Cortex for 'organisations of national significance'
Since 2013, the GCSB has used its "Cortex" suite of cyber defence systems to detect and disrupt attacks on "organisations of national significance".
Last week's cyberattacks on Australia did not succeed in disabling any infrastructure or the theft of any data, according to initial reports. And Little said the GCSB did not detect any threats out of the normal here.
But cyberattacks are costing our economy. Toll Group, Fisher & Paykel Appliances and Lion have all seen significant disruption to their businesses, with manufacturing and stock management systems down for weeks, following recent ransomware attacks - which a report by security company Emsisoft estimates have cost NZ at least $37.5m this year.
GCSB says it has prevented $100m in harm
In a report delivered in February, the GCSB said, "We have continued to improve and advance our Cortex cyber-defence capabilities, which we calculate have prevented almost $100m of harm to nationally significant organisations since June 2016."

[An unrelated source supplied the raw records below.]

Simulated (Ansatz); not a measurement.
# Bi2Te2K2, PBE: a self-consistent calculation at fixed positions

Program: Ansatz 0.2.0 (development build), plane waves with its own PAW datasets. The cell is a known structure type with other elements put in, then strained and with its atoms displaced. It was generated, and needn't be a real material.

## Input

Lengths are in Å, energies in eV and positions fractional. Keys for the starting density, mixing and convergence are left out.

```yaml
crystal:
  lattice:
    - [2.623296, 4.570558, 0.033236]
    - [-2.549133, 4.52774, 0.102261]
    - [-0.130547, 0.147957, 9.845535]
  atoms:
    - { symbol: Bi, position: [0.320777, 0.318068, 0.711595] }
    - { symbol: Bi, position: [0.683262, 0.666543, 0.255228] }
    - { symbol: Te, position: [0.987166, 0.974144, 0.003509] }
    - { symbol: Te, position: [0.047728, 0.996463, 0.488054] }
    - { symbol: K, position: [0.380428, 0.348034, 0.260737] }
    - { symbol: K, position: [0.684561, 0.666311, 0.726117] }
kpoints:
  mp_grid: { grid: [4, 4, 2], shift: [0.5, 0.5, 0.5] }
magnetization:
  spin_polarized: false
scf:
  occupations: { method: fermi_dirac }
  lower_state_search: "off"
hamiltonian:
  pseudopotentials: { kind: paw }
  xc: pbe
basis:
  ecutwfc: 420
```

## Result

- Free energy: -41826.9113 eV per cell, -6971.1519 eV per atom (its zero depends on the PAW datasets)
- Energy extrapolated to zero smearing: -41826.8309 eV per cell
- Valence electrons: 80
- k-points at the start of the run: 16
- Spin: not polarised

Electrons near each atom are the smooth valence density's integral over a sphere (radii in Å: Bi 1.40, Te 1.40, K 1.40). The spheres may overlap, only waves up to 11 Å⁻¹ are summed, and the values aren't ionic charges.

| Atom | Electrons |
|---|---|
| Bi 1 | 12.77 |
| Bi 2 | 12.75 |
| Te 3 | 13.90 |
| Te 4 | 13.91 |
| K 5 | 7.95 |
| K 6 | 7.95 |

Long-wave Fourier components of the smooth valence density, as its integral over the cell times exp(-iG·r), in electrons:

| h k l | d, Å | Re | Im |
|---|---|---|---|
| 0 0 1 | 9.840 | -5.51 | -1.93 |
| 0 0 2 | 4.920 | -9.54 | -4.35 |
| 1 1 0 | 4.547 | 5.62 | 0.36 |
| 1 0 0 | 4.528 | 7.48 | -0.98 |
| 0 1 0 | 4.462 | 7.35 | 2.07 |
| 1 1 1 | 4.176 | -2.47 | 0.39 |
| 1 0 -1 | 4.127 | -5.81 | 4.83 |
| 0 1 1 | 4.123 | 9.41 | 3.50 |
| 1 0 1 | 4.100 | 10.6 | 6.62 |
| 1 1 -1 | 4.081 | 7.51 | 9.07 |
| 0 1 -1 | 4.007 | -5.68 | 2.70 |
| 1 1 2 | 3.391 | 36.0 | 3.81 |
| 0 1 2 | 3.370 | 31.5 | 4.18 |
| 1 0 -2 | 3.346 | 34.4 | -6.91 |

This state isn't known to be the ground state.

It said $27.7m in harm was prevented by Cortex in 2019 as the GCSB assisted or advised some 800 organisations. The agency reported there were 339 cyber attacks on NZ "organisations of national significance" in 2019. Of those, 131 had "links to state-sponsored actors - the same proportion as the previous year," when there were 347 attacks.
Beyond Cortex, since 2016 the GCSB has been required to vet proposed telecommunications network upgrades under the Telecommunications (Interception Capability and Security) Act - the legislation that created the process that saw Huawei blocked from Spark's 5G mobile network upgrade on un-named national security grounds (later hinted at by GCSB director-general Andrew Hampton).
Little has pointed out that New Zealand businesses and individuals hit by a cyber-attack can also contact the Government's Computer Emergency Response Team or Cert NZ, created in 2016 with at $22.2m budget (which got a $2.2m per year boost in Budget 2019). Cert NZ, headed by director Rob Pope, acts as point of first contact or triage centre, directing victims of cyber attacks to the relevant police or tech support contacts. It also offers alerts and advice.
And he pointed to Netsafe, which was created in 1998, but was considerably beefed up in 2015 after it was named as the lead agency for the Harmful Digital Communications Act. A lot of Netsafe's activities involve online abuse and bullying, but it also has a cybersecurity remit.
Budget 2018 set aside $8 million to be spent over four years on new cyber-security policy. The Government did not immediately answer a question on how that process was tracking or what new policy was in train as a result of the funding.
Some analysts put China in the frame for last week's cyberattacks on Australia. Morrison did not name any state.
New Zealand has not had the same adversarial relationship with China. But regardless of whomever was behind last week's attacks, NTT cyber-security head Matthew Lord told the Herald that Kiwis should not be complacent - particularly organisations that had operations on both sides of the Tasman.